# A pointer to the correct approach, please?

#### GaiusScotius

##### New Member
Please excuse what may sound to be dumb question to people who understand statistics, but I'm stumped. I'm also a lawyer stretching my high school math, so please be gentle on that front ...

I suspect this question is an extension to the earlier thread entitled "Extrapolation - gearing info of a population from a sample".

I am analysing how many man-hours particular types of legal matters have taken to complete with a view to making better estimates in the future. I have a sample of about 200 that we've dealt with over the past few years, ranging from 5 to 13.5 man-hours (rounded to the nearest 15 minutes). The mean is about 9.5 man-hours.

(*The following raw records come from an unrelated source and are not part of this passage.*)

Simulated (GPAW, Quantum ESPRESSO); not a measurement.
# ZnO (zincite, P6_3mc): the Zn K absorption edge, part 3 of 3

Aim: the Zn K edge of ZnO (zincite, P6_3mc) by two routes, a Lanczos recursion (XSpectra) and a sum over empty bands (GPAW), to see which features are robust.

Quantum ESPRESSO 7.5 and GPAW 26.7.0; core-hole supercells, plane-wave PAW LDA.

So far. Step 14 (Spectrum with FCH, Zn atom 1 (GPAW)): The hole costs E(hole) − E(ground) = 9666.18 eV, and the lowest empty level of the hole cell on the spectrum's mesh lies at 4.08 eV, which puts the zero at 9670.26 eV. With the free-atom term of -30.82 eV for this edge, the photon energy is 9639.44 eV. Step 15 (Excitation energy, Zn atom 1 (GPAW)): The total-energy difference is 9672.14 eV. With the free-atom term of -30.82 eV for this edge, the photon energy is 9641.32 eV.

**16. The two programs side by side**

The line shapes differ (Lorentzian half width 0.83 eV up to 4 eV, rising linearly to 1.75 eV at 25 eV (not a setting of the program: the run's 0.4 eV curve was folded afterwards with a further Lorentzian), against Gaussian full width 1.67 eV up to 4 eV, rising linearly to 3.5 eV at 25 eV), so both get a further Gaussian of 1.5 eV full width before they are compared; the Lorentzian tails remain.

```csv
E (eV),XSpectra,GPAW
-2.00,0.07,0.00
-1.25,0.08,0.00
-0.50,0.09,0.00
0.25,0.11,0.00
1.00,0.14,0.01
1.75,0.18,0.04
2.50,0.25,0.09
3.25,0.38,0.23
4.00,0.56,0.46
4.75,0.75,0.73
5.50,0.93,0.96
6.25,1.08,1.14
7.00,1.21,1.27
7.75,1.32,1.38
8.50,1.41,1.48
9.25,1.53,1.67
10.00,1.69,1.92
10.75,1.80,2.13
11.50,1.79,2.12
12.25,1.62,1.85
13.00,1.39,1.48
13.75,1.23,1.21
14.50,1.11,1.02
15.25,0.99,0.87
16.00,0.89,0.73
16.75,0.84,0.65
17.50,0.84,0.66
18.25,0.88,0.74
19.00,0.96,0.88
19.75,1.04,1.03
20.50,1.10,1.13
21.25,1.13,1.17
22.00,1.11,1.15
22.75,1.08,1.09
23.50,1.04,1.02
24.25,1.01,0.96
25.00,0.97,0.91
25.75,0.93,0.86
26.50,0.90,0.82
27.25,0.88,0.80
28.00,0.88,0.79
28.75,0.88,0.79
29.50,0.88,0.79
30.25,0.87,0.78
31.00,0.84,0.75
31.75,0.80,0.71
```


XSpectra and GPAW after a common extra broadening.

Plotting a histogram the distribution looks log-normal ('ish). That may be just what I'm expecting to see, but I suspect it's right on the basis that here must be some minimum time greater than zero required to perform any piece of work and, as there are so many more ways for things to go wrong than right, there seems no reason to think there's some upper limit to how many many hours the work could take (other than the client pulling the plug on the transaction).

I can see, however, that a log-normal distribution admits that any number of man-hours greater than zero is possible, but in reality there must be a hard, lower limit greater than zero to how long its takes to perform any task. For example, if my flat out, error free typing speed is 100 words per minute a 1,000 word letter will take me 10 minutes to type; depending on the number of typos I make it could take longer, but it can't be shorter.

Q1: Is there another distribution that more accurately describes this type of behaviour than the log-normal?

Next, I'd like to be able to make statements along the lines of "to date it has taken us on average 9.5 man-hours to perform work like this, the longest we've seen has been 13.5 man-hours and I'm XX% certain that similar work it won't exceed YY man-hours".

I thought about fitting a log-normal curve to the sample data (thank you R) and calculating the value for some arbitrarily high confidence limit (say 99%), but then realised that approach would only be correct if the sample distribution was a very close fit to the population distribution. That may be true for this particular dataset as it's reasonably large, but there are other datasets where we only have a handful (10s, not hundreds) of samples. In general the assumption won't hold.

If I was dealing only with the mean number of man-hours, the standard error (variance) of the mean would work, which I can calculate using the t-statistic:

m* ± t * s / √(n)
[m* = sample mean, s = sample standard deviation, n = number of samples, t = t-statistic for n-1 degrees of freedom]

I could then make statements like "I am 99.7% certain that the mean (of the population) will not exceed the (sample) mean plus three time the standard error of the (sample) mean".

However, when it comes to calculating an equivalent to the standard error of the mean for an arbitrary confidence level, and beyond appreciating that it must in some manner incorporate both error in the (sample) mean and error in the (sample) variance, I'm completely stuck. I'm also concerned that I may be chasing a wild goose...

Q2: Is there a statistic I can use?

Thanks.